Reviewed by Andrew Kasch
Starring Namoi Watts, Simon Baker, David Dorfman
Directed by Hideo Nakata
Released by Dreamworks Home Entertainment
The term “unrated” is thrown around a lot these days, usually by studios looking for a cheap buck. Most simply toss in a few minor deleted bits and advertise the entire package as “the version you couldn’t see” (even though they were the ones who wouldn’t let you see it). Thankfully, the new edition of The Ring Two is the real deal; and while there isn’t any extreme content added back into the mix, fans are treated to something better: a vastly superior film.
The story is always the same: An innovative foreign director crosses over into the Hollywood regime, where frigid studio executives on a quest for mainstream appeal quickly compromise his vision. More often than not, this results in a mess that alienates both devoted cinephiles and casual moviegoers alike. In this case Dreamworks didn’t respond to director Hideo Nakata’s subtle approach and gave his U.S. debut a rushed post-op job in order to make it more accessible to attention-deficit audiences. This only begs the question: Why the hell did they hire Nakata and act surprised when he delivered a Nakata film? After all, his Japanese Ring created their entire franchise.
For those lucky enough to have missed it in theaters, The Ring Two picks up several months after the events of Gore Verbinski’s original remake (now there’s an oxymoron!). Rachel and Aidan have relocated to Oregon in hopes of starting life anew, but the past comes back to haunt them — literally — as Samara resurfaces to once again terrorize mother and son. This time the dead girl takes hold of Aidan and uses him as a vessel to re-enter the world of the living.
While the damage has already been done thanks to the abysmal studio edit, at least Nakata’s definitive version has been given a new life on DVD shelves. Incorporating over twenty minutes of new footage, The Ring Two now carries a totally different vibe. While the theatrical cut lacked any trace of Nakata, this version uncovers his J-horror roots and gives the film a much-needed dose of atmosphere and tension. Gone are many of the old jump scares and musical stingers, replaced by scenes that feel more restrained and ominous.

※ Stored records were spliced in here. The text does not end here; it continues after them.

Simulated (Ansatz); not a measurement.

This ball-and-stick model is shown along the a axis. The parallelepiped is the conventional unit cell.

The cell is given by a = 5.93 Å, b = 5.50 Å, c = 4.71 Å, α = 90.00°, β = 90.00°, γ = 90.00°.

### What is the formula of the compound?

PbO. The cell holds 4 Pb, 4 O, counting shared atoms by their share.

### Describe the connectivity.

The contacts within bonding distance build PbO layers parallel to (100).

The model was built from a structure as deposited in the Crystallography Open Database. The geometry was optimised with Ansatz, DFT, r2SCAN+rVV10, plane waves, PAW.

One of the many differences can be found in the fair sequence. In the theatrical film Aidan enters the bathroom, and we see a quick image of Samara in the corner, followed by a hokey music video style jump scare. In Nakata’s cut the scene goes on much longer: Aidan interacts with numerous bathroom appliances that start going haywire before
Samara appears and slowly floats towards him from out of the corner. It’s a genuinely creepy little moment full of build-up and pay-off, neither of which were present in the original version.
Virtually every scene has been re-edited to give the film a more slow burn feel. Shots go on longer, the pacing is more deliberate, and many spooky nuances have been added into the sound mix (the trademark “Sadako noise” from the Japanese films even makes an appearance). There’s also a wealth of additional character moments that add weight to the overall story. As a whole, The Ring Two now feels much closer in spirit to the J-horror than Verbinski’s flashy remake.
But even in its improved state the film still carries its share of problems, mostly due to pedestrian scriptwriter Ehren Krueger. While Naomi Watts does her best with the material, Rachel is still a flat character and some of her dialogue is absolutely wretched (yes, the hideous one-liner is still present). A few of the FX shots look awkward, and there are moments when Nakata feels restrained by the trappings of making a sequel to another director’s re-interpretation.
Still, it’s amazing that the film turned out as good as it did, and that’s partly because Nakata is working in familiar territory. Maternal issues have long been at the heart of the director’s films, and he manages to wring genuine emotion from the Rachel/Aidan relationship (something that Verbinski’s film sorely lacked). When all is said and done, the movie’s strongest moments are not the scares but the intimate moments found in the second half.
While it’s not the sequel mainstream audiences wanted, Hideo Nakata’s final vision is a deeper, quieter, and more personal film than Verbinski’s predecessor. There are still plenty of flaws to be found, but this new version gives The Ring Two exactly what it was missing in the theaters: an identity.